Dance the Mutation was a monthly column from Ears to Feed contributor Jesse Locke, highlighting the most exciting new music releases and archival reissues that came across his radar. Dance the Mutation was also a radio show on KPISS FM, and before that it was a song by Simply Saucer, the band that Jesse wrote an entire book about.
Fievel is Glauque – “Save the Phenomenon” (MATH)
Hot on the heels of their tour with Stereolab, Fievel is Glauque have announced their debut studio album. On Flaming Swords, the rotating ensemble(s) of international musicians led by French-Belgian vocalist Ma Clément and hyper-prolific New York keyboardist Zach Phillips continue to serve brain-tickling chamber pop delicacies in bite size portions. Showcasing their spontaneous creativity by recording the album with an ad hoc septet in a single evening, first single “Save the Phenomenon” is a breezy collision of alto sax blurt, yawning pedal steel, and drumming that will make your heart pick up the beat.
Quinton Barnes – For The Love Of Drugs (Grimalkin)
When I interviewed noise-rap artist Quinton Barnes for Xtra in 2021, he laid out his musical ambitions clearly: “I don’t know how to do it yet, but I’ve been wondering how aggressive you can go with instrumentation and vocals before it becomes displeasing. I’d like to take that to its logical conclusion and make something really harsh that’s still rooted in R&B.” This tension is stretched to its breaking point on Barnes’ third album, For the Love of Drugs, as the young Kitchener-born artist spits rapid-paced couplets about his hedonistic desires and intrusive thoughts of violence over grinding industrial beatscapes. Fans of “Wavvy” era Mykki Blanco or Barnes’ former Grimalkin label mate Backxwash will find new reflections in this nightmarish hall of mirrors.
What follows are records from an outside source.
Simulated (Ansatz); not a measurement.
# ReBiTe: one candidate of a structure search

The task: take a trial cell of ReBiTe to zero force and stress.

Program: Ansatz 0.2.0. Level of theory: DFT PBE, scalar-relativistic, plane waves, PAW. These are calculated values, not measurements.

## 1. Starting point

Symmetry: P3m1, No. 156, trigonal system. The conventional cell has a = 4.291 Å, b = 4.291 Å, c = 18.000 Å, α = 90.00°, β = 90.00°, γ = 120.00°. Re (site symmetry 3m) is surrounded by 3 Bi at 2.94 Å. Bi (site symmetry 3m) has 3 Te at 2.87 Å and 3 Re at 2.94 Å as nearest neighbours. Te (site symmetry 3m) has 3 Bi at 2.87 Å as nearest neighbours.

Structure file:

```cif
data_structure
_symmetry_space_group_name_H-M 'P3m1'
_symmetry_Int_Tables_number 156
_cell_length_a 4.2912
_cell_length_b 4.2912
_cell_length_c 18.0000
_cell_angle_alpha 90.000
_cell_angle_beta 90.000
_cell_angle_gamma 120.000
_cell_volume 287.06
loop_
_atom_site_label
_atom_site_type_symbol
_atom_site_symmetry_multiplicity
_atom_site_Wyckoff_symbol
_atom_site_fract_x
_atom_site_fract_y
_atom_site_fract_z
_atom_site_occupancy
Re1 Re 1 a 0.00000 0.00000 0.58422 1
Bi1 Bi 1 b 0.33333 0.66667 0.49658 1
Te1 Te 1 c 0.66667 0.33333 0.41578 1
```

Dogpatch’s Clarence Reid episode
Every time I listen to Dogpatch, the podcast helmed by Numero Group’s Dante Carfagna and Jon Kirby, I walk away with a new musical obsession. Their latest episode focuses on the songwriting efforts of Florida legend Clarence Reid, better known as his outrageously crude alter ego, Blowfly. When he wasn’t singing nasty parodies, Reid was capable of something else entirely, crafting a string of hits for artists like Gwen McCrae, Betty Wright, and KC & The Sunshine Band. As the Dogpatch hosts explain, Reid’s sunny arrangements were clouded over with feelings of desperation as his lyrics painted pictures of doomed relationships and forbidden love affairs. One of the most potent examples is Vanessa Kendrick’s original, heartbreaking take on the Gwen McCrae smash “90% Of Me Is You.”
Racquel Gonzalez – Sonic Creations For Violin and Lyra (Trouble In Mind)
For her inaugural entry in Trouble In Mind’s Explorer Series – limited cassette releases showcasing the more experimental sides of the long-running label – Racquel Gonzales coaxes otherworldly sounds from her string instrument and the “organismic” Lyra-8 synth. Whether constructing harsh electroacoustic walls or bleepy lattices of insistent arpeggios, this is mind-stimulating music of the highest order. Press play and let her sonic creations unspool.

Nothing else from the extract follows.